Thursday, February 27, 2014

Scenes from this week

Hoping to turn this...

in to this.
(with a recipe I found here) 
Crossing my finger that it works, because I've been waiting on this dough for like 15 hours now. 

So very pretty...but we're all still so very sick of it. 
I bet the crew that was outside of the kids preschool trimming trees in this storm agreed with me. 

We said goodbye to our last crib. And for a family that not so long ago had 3, this is one big (and VERY welcomed) deal. 

So goodbye crib, hello big girl bed!

Monday, February 24, 2014

Kate can...

1. Say "ta-da!!"
2.  Mimic (mock?) her father 
(Which is not at all funny. Seriously. Not at all. Right Corey?)
3. Discard criminal evidence when approached. 
(Which is normally sorta funny, except when said evidence is an unopened can of diet coke, and when said method of discarding is to throw, and when the scene of the crime is the dining room- seeing as how throwing unopened cans of carbonated beverages causes them to explode. Yes, yes this did happen.)
4. Force any and all unsuspecting violators out of her space. 
(With "her space" being defined as my lap.)
5. Help unload the dishwasher and washing machine. 
6. Take her own clothes off. 
(Which is a serious inconvenience....see?)
7. Make epic messes
(See above photo... uncropped)
8. Give huge hugs and perfect smooches. 
9. Share moms tuna sandwiches. 
10. Climb with purpose.
(And has the bruises to prove it.) 

Friday, February 21, 2014

Snuggly Sisters

Kate gets her big girl bed next week...
she was not prepared to wait that long. 

Monday, February 17, 2014

Wednesday, February 12, 2014


Ever have that weird 'something smells funny' issue but you can't pinpoint the cause? Well, maybe you too have an ancient pb&j lurking in the depths of an old forgotten lunch bag, hiding behind your laundry room door. 

My amazing neighbor loves to buy these chips from some Amish store, eat about .1oz of them, and then give them to us for "the kids"... except "the kids" really translates to "me" when I'm crabby. See how big the bags are? That's weeks of bad mood snacking material. And about 17 extra pounds. 

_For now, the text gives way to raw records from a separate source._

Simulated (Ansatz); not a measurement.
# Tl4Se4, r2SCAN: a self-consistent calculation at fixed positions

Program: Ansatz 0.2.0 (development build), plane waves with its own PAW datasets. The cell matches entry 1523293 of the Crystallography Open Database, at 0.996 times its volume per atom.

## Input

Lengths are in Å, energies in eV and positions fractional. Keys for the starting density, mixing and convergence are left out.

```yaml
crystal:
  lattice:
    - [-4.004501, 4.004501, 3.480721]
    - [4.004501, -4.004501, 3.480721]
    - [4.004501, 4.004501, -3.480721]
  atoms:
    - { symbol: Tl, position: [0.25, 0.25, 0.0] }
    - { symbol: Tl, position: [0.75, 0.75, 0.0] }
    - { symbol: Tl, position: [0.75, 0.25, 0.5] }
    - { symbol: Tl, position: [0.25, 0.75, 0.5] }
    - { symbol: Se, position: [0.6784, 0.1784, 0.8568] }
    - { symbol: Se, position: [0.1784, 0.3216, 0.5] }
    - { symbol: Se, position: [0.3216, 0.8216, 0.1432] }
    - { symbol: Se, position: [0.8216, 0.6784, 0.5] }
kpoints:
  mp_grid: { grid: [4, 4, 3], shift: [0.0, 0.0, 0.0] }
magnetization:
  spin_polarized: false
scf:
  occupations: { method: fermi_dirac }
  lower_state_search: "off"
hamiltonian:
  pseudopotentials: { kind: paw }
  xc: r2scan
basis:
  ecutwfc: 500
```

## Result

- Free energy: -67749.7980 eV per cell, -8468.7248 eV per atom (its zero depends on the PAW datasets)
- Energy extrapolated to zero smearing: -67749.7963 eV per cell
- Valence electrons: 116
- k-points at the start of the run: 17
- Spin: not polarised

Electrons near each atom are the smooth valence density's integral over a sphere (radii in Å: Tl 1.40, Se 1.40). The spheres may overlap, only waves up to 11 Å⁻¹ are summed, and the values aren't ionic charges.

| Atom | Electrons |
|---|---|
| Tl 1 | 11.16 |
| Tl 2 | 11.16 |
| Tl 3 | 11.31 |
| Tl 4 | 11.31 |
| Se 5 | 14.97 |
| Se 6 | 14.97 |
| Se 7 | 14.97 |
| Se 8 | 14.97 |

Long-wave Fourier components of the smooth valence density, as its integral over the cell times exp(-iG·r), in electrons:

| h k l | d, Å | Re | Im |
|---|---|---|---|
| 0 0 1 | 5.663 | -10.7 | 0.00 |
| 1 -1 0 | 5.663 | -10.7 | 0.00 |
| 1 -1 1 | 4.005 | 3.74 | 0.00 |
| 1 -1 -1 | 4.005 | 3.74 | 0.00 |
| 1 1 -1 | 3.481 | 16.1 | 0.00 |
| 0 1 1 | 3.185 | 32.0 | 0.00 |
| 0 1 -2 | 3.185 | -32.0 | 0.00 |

There's clutter again. Which would be easily cured if I would just stop cmplaining about it and do it...but where's the fun in that?

Especially when you have something like this that is supposed to eliminate said clutter. 

I let them climb on the table 579 times a day. And I don't care. It's february and I feel like at this point if they wanted to spray paint the inside of my house I would let them. We are bored. We need nice weather. 

And my favorite? 
Kate pulled all of my pot roast leftovers down off the counter yesterday when I stepped into the garage to grab something. She said "uh-oh" and I cried because that was the last thing my fragile mental state could handle (and I was hungry and very excited to enjoy them). 
It was time to pick Claire up from preschool. I grabbed Danny and Kate and off we went. 
While standing there waiting, some mom I didn't know started to look at Kate and went over to her thinking that she had dried blood on her head and was in need of assistance. 
It was in fact pot roast gravy from the leftover incident that had dried all over her head. 
My baby was not bleeding, which was of course good news, but she did smell like beef and looked seriously neglected- which was humiliating at best. 
I would love to show you a photo, but I quickly ran to the car and did a spit-on-my-mitten-and-scrub-her-face bath. 
Oh how we need spring to come.
So badly. 
So so sooooooooo badly. 

Monday, February 3, 2014

A new trick

This past weekend was most productive... for some. 
Kate learned a very useful new skill, courtesy of her older brothers and sister. 
No, it's not blinking, though, my life would be much easier if it was. 

It's gate climbing (sigh), 
 give your mother a stroke 37 times a day

She's very good at the actual climbing, so it's not really that part that makes me nervous. 

And she's nice and careful going up, so it's not that either. 

She loves playing in the bedrooms, and hasn't been up there much other than to sleep so she's very interested in all the new (to her) things the kids keep up there. But, her baby attention span only allows her to stay up there for 15 seconds at a time so the up and down is constant. And therein lies the issue. 
The coming down process ages me roughly 10 years a day. I figure at this rate I have about a week to live. 
I have said for a while now that she is my best climber (or worst depending on how you look at it). Danny, her go to source for all things naughty, didn't do this until he was 23 months old so she's got him beat. 
She's been pretty good so far, with only 1 fall which left her sweet little head feeling like one of these
So, down will come the gate...for good this time. And hopefully we will all survive to see another week! Or at least until the warm weather arrives and we can go outside to where the real injuries come from!